Speech for user interfaces
Once again, speech is being proposed as an interface for PDAs and mobile phones.
This idea has been around for years - I remember when I was at school 15 years ago working on an electronics project to recognise key words, and back then it was seen as being "just around the corner". Microsoft have also put a lot of effort into speech research, and whilst voice synthesisers and simple recognition are a part of modern operating systems, we still use it in a limited fashion.
And I don't see this changing until a few really large problems are solved:
- How do you deal with background noise?
- How do you deliver quality of recognition that's appropriate for the consumer market? 90%, 95%, even 99% accuracy aren't good enough. And let's leave aside the difference in individuals voices: mobiles aren't just used when you're calm, in a sterile environment. You slur down then drunkenly, scream at them when you're having an argument, whisper when you're talking on the train - there's a massive variance in what speech recognition kit has to work with.
- How do you differentiate between commands for the phone and the content of what you're saying?

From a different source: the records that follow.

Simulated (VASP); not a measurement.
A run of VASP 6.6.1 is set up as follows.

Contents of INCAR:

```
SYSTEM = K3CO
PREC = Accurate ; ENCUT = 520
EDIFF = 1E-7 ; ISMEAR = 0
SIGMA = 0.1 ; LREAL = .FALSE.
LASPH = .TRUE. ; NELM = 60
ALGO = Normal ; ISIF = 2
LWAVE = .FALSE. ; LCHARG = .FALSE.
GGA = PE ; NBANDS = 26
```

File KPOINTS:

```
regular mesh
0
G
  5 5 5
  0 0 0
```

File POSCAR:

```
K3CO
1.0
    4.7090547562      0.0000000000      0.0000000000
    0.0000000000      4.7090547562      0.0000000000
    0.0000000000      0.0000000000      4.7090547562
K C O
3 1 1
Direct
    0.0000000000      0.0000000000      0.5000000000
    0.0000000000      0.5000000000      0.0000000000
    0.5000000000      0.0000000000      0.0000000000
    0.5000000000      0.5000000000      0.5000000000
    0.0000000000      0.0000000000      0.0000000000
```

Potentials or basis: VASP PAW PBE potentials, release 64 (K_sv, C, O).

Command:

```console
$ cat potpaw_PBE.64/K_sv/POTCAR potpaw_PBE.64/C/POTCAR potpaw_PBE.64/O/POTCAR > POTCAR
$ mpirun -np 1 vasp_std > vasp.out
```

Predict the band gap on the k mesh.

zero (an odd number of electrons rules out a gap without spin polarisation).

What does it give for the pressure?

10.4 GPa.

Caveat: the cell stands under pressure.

And finally: what are the social implications of this? How will people react to mobile use in public when it involves speaking commands clearly to your device (for text messaging, say)? How will the office environment change to accommodate the constant chatter of workers talking to their machines? Even if the technical problems go away, I'd put money on many of us choosing to stick with existing means for data entry, because they're good enough and they don't involve broadcasting what you're typing to anyone within listening distance.
And more generally, is the lack of keyboards on PDAs and phones such a massive problem? (That's not a rhetorical question) What would the ability to easily enter larger volumes of text add to our experience of using mobiles?